Consider the Palette
14 November 2010
It’s the night before the publication date of Jonathan Safran Foer’s Tree of Codes and here I am about to tell you all about a palette. Now, call me thick (which is very likely), but before the other day I don’t think I quite understood what a palette really was. Here’s what happened: I get a call from reception telling me to come downstairs for a delivery. “Can’t they come up?” I say, a little annoyed. “No, I’m really sorry, they just can’t.”

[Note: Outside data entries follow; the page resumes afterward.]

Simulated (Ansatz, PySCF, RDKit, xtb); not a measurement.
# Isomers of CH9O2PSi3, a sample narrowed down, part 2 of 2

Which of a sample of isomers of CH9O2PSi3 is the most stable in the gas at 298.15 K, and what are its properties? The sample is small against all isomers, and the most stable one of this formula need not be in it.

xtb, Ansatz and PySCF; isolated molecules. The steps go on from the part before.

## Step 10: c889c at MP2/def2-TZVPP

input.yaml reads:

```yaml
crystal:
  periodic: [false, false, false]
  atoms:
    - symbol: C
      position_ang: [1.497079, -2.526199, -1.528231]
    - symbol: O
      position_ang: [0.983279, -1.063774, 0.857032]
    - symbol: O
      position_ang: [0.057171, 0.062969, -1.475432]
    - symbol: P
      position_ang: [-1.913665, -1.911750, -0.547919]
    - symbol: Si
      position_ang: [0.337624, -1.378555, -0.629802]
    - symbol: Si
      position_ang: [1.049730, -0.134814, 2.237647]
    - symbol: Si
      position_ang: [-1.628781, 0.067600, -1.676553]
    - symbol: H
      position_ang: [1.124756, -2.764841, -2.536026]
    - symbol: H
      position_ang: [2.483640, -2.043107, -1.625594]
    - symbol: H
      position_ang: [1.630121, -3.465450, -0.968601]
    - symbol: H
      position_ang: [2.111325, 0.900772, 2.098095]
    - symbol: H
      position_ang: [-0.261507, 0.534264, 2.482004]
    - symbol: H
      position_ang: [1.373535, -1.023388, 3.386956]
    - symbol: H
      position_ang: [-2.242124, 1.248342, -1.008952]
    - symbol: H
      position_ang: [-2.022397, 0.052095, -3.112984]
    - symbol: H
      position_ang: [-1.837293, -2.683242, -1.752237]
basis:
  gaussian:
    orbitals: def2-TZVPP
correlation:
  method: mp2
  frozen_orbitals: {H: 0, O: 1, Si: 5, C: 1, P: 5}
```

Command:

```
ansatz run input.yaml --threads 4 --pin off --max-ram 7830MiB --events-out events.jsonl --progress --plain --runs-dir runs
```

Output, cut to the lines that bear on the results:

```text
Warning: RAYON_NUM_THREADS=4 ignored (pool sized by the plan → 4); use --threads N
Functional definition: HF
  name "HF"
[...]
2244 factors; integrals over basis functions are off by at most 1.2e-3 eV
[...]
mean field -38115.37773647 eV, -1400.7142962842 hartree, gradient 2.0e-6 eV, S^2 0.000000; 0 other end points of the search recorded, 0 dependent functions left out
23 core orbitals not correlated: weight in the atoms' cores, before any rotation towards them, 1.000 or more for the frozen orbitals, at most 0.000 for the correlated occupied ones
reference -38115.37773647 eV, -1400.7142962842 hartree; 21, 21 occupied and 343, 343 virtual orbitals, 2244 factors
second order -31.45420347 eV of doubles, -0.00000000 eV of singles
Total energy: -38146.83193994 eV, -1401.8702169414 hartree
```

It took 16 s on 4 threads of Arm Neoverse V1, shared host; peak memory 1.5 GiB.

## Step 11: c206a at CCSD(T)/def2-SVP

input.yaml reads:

So, I go downstairs, and standing there is a man with a palette. You know, one of those big wooden slatted things with an even bigger orange mini-crane thing on wheels to help move the heavy wooden slatted thing.
And the man says to me, “Where do you want it?” So I start to laugh and explain to him that he’s got to help me bring it all upstairs. Up four flights of stairs. Britt was out at a meeting, so here I was on my own with this palette and this orange thing and a lot of stuff.
Palette fixation aside, I have to tell you about all this stuff. We had asked Die Keure (our beloved Belgian printers) to send us everything they had kept while making Tree of Codes because, we told them, we “wanted to use it somehow”. So they sent us everything:
- Reject cover sheets (which is what I thought to take photos of on my phone)
- Massive un-trimmed die-cut sheets
- Long die-cut sheets
- Unused pages from books
I don’t need to tell you that I made it upstairs with everything okay and it’s sitting nicely in enormous piles in A&B Towers as we speak. The lovely tall and super talented Jon Gray stopped by the other day to take a look at it all and we’re going to make some pretty incredible stuff out of it.
We’ll let you know. You know we will. And it’ll be stunning. We’re really excited about it all. And I’ve got to admit, I’m kinda relieved I finally know what it means to get a palette delivered.